The problems with selecting on significance

Author

Ryan Briggs

Published

February 25, 2026

Current research production practices in the social sciences put a premium on statistically significant results. A common gloss on this is that our goal is to discover things, so journals prioritize results that are statistically distinguishable from zero. Authors know this and so often don’t even submit null results to journals. The end result is that between 2010 and 2024 94% of all statistical articles in political science claimed to reject a null hypothesis.

This might seem great—we’re discovering a lot!—but I worry that this research production ecosystem has major problems. In this post I’m going to explain why and when filtering research based on statistical significance, also known as selection on significance (SOS), is a problem. I will also propose and critique one alternative and discuss a final idea that could help ameliorate these issues.

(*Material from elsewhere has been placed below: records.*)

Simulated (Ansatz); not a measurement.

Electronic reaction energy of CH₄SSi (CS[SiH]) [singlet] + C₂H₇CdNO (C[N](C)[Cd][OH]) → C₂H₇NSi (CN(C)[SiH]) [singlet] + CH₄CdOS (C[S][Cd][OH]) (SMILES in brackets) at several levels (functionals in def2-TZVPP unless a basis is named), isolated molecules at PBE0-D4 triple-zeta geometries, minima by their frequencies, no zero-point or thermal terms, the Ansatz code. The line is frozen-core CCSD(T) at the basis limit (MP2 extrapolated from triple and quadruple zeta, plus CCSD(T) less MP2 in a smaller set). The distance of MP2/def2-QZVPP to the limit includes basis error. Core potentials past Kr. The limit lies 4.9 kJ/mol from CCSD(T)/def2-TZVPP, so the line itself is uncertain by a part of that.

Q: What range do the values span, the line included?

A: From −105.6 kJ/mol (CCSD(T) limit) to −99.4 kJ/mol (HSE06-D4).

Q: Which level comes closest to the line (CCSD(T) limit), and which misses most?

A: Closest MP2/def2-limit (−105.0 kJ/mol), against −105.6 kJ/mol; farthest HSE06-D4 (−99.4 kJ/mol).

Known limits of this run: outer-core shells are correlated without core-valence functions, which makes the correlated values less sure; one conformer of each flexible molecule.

I think a useful starting point in these discussion is to say what you want out of the published literature. I don’t have a full answer, but one thing that I would like is for published research coefficients to be unbiased. If a published result has an effect of 1, then I would like to (correctly) believe that if I were to somehow average across all (published and unpublished) research conducted on this topic with similar setups then I would get something like 1. Ideally, this would also be informative of future replications of the research too.

Most of what I’m going to present below is logical argument, but for people who want more clarity I have a simulation that more clearly shows my thinking at the end for people who like that kind of thing. It’s just a toy model and you should not anchor on any parameter value or result. Rather, it’s there to more clearly communicate how I’m thinking about things and so anyone else can modify it and see what they get. Finally, none of this is new but I hope that there is value in explaining all of this in plain language in one place.

Selection on Significance

Let’s think about what happens if you conduct many hypothesis tests and then filter them based on whether or not a p-value crossed a threshold like 0.05. The figure below shows a null distribution and a sampling distribution. The x-axis shows standardized effect sizes and the sampling distribution is centered at 1.96, meaning that there is a 50% chance of a draw from the sampling distribution ending up in the shaded blue rejection zone of the null. This is a test with 50% power.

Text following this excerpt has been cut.